It's a real possibility that I were doing something wrong... Thanks for taking time on this.

Okay, so the problem is I'm iterating over the entire tree basically every time ->set() is called in order to decide if I should execute the "complete" callback or not. Turns out for very large trees like 10000, this means at least 10000 ->set() calls which means at least 10000 * 10000 iterations... so O(n^2) time based on the size of the tree (and actually more, since I'm only talking about the base nodes). This is not ideal.

The only other reason I try to calculate the hash on ->set() is if the value being passed to ->set() is very large. For example, if you had a tree size of 32 and your ->set() values were 1GB each or something, then there would be no reason to keep them around once the hash has been made of those values, so I try to re-calc every time.

So basically in the case of very large values passed to ->set(), you want to re-calc more often, and in the case of very large trees, you want to re-calc less often. Right now I don't let the user choose. I'll look into a way to allow the choice for the user so the 10000 node case can be covered.
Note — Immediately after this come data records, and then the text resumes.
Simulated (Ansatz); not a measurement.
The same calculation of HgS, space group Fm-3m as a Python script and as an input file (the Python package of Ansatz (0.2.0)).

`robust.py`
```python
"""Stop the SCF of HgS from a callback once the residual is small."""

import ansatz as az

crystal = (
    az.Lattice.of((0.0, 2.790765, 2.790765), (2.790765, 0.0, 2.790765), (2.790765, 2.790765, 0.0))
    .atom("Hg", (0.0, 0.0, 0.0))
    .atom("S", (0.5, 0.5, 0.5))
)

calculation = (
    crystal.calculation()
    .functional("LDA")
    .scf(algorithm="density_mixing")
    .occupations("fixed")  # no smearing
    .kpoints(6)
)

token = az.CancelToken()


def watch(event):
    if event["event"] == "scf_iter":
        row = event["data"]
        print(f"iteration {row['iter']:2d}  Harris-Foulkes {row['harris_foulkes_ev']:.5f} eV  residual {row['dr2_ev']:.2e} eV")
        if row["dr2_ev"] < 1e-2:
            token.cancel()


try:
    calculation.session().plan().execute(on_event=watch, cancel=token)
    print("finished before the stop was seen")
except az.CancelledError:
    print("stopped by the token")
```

Just as a note, It took my computer 2 minutes to do a tree size of 10000 with recalc on. I hacked it to turn the re-calc off just to see how fast it was, and it took 300ms instead, so about 4 orders of magnitude improvement.

Look for an update soon.

That was fast! Nice.

Seems right to me to try to optimize this library before any possible port to other languages.

I have at least other question but I'm gonna open another issue for that.

So I know this was a LONG time ago, but I released 2.0 and it definitely fixes this issue by default now. So I'm going to closed this as fixed.